Amuse Bouche: Weekly Musings on Food & Life

12Mar09

2008-19-02_artichokes

Putting the Art in Artichoke

by Suzanne Lenzer

Few vegetables hint at spring as intensely as artichokes. Yes, asparagus is up there, and of course the first ramps do their part, but these tightly clenched buds are the ones that declare it in a commanding sort of way. To me these thistles are the ones that sit there proudly in their baskets or crates and assert that it’s time for winter to move on.

I realize that in California artichokes are easier to come by all year round than out here in New York (almost 100% of the artichokes grown in the States come from California), but even so, as more of us are trying to eat with the seasons, now is the time to really embrace this well-armored vegetable. I know it’s intimidating–all those dense petals with daggers on the tips protecting the internal choke. And that coarse foreboding hair-like substance that hides the delicate heart. It does seem like a lot of work when you really just want something to eat.

But if, like me, you don’t just like artichokes but covet them, you know a little bit of work is worth the effort. Artichokes braised in white wine with a bit of pancetta. Artichokes blanched and sautéed in olive oil and topped with preserved lemons. And what’s lovelier that a thinly shaved raw artichoke salad, tossed with curls of fresh Parmesan cheese and generously drizzled with olive oil and lemon juice? All of these are enough to make me long for March.

It’s worth noting however, that you don’t have to actually do a lot to enjoy artichokes in the simplest form. Growing up all my Mom did with artichokes was trim the stem and steam them for about forty-five minutes. Then she’d melt some salty butter and set a small bowl of it between two of us to share. We’d pluck the petals from the wobbling bulbs, dip them in the butter, and clench the leaves between and teeth, pulling to liberate the fleshy bit at the end. Then, when we’d reached the tough center, my Dad would remove the fuzzy top of the heart and slice up the meaty center for us to share (two artichokes for four was the rule). This was always the treat worth waiting for (which is why today, I insist on one artichoke per person)
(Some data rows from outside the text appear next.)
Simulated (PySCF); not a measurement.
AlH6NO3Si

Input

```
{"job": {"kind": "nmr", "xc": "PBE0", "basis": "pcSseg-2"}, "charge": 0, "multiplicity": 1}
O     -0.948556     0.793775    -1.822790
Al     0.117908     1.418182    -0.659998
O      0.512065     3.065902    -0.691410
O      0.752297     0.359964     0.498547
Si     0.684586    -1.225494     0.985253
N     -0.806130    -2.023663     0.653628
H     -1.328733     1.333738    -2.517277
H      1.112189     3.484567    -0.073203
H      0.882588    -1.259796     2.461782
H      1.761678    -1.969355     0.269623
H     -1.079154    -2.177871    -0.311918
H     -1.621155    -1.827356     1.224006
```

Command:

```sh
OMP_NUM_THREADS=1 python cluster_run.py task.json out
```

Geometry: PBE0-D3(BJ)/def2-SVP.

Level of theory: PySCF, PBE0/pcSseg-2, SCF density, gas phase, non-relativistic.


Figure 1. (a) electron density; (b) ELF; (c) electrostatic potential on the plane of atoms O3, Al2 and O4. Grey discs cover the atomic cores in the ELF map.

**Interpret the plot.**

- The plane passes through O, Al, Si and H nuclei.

So this weekend, when you’re thinking about dinner, don’t ignore the noble artichoke because it’s got a defensive exterior. Treat them like you would a lobster (also a rather intimidating yet edible delicacy) and stick them in pot with some water until the leaves are just tender enough to pull away and melt some butter for dipping. Or get a bit fancier and try this simple braise. Either way, I bet you’ll feel like spring is on its way with that first bite.

Simply Braised Artichokes

¼ cup extra-virgin olive oil

4 garlic cloves, thinly sliced

2 globe artichokes, trimmed and halved lengthwise

1 to 1 1/2 cups chicken broth

Kosher salt and freshly ground black pepper to taste

Freshly grated Parmesan, optional

1. Trim the bottom of the artichokes and about ¼-inch off the top. If you like you can also use kitchen shears to trim the tops of the external leaves, but this isn’t necessary. Slice the artichokes in half lengthwise and using a paring knife or sturdy teaspoon, scoop out the coarse fibers and sharp yellow petals just above the heart. (At this point if you’re going to let the artichokes sit for any length of time, put them in a bowl of water with lemon juice to avoid discoloring.)

2. Put the olive oil in a heavy saucepan over medium heat, add the garlic and cook until fragrant, about two minutes.

3. Add the artichokes and toss until they’re coated with oil. Continue cooking the artichokes, cut side down, until they just begin to turn golden, about five minutes.

4. Add a cup of the chicken broth, salt, and pepper and bring to a boil. Cover the pan and reduce the heat to medium-low, and simmer for about 30 to 40 minutes, or until the exposed heart is easily pierced with a knife. Check the artichokes every fifteen minutes or so to make sure the liquid hasn’t boiled off, if it does, add more broth.

7. Transfer the artichokes to a plate, turn up the heat, and reduce the remaining liquid until desired thickness. Drizzle the artichokes with the pan juices and serve topped with freshly grated Parmesan.